I made a few minor tweaks to sounds this week as well. This was mostly bringing levels down on a few sounds that felt a little too loud after I dropped levels on most super loud stuff last week.
Setting up early on a wiped server last week, I managed to scrape together some tin cans, gunpowder and junk from the caves to produce an Eoka with a few rounds of ammo. Some asshole was chasing me and I blasted him point blank--thinking it would be a clutch move--and he wasn’t even phased. Eoka needed a buff. To that end, I’ve drastically decreased its aimcone so that more pellets will actually hit the target you’re aiming at.
I guess the Muzzle Brake was a little OP after all! I spent some time testing it in a controlled environment and its TTK was nearly the same with and without, except you didn’t have to control recoil with it. This was unintended. It really was only supposed to be good up close and quickly have its effectiveness fall off with distance. To that end, I’ve made the following changes to bring it back in line with its original specifications.
  • Projectile velocity decreased 20%
  • Projectile distance decreased 25%
  • Aimcone drastically increased
What this means is the bullets take longer to reach their targets, their damage falls off sooner, and it’s even more inaccurate due to aimcone than before. Hopefully this will bring it to a place where it is advantageous to use in close range, but terrible at long distance.
Work continued on Animal AI this week. It’s still not perfect, but I did fix a few issues. Animals will bump up and down less often, and some animals have a bit of a blind spot behind them so you can sneak up on them. Wolves and bears will flee less often, and most animals have increased health. They’ll also figure out when they’re stuck and attempt to flee. There is still a tonne of work to be done here, and things are going to keep on changing as I get better at using Apex AI, so stay tuned.
We’ve been experimenting with the parameters of the anti hack system over the course of the week and improved any parts of it that were causing false positives when the detection was configured to be stricter. I think we made some good progress on most of the server side hack prevention systems this week, improving the detection rate while simultaneously lowering the amount of false positives. This is of course still an ongoing process since we have to do these improvements one step at a time so we can verify the changes on the live servers.

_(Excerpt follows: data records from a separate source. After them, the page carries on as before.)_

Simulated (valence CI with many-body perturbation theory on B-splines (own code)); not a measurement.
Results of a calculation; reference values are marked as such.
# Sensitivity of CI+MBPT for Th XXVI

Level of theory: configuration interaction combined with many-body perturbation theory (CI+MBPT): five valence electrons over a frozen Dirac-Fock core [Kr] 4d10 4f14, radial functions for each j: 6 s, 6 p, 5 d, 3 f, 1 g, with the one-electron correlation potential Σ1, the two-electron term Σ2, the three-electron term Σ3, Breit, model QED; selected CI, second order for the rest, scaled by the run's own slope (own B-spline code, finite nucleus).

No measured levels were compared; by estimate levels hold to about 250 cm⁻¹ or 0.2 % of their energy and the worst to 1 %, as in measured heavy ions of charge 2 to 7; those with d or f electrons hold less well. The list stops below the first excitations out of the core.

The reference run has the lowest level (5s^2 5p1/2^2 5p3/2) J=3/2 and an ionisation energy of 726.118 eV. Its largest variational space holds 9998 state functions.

I added pooling support to a bunch of fairly common entities that were still missing it. This reduces the overhead when their objects load in and out of the world, eliminating frame rate drops in the process. The affected entities are as follows:
  • Animals
  • Locker
  • Search light
  • Water catchers
  • Recycler
  • Repair bench
  • Turrets
  • Hidden stashes
  • Wildlife traps
I added a feature this week that allows you to name your shops! When people mouse over the icon on the map they’ll see the name. It’s limited to 32 characters right now, but it should help shopkeepers differentiate themselves from all the other little green dots on the map.
One of the major issues with community hack reporting were cheaters that either scrambled their name or changed it to the name of other players on their server. This made it difficult for people to find the person they want to report as a hacker. Given that we allow a massive set of unicode characters in player names simply disallowing exact duplicates of other people’s names really doesn’t address the core issue. So what I ended up doing was to change the death screen to show the name the other person currently has on Steam rather than the name that’s cached on the server. In addition to that I changed the F7 player selection such that the last person to kill you will appear at the top of the list. This should help make community hack reports easier for you to submit, more reliable and easier for us to process.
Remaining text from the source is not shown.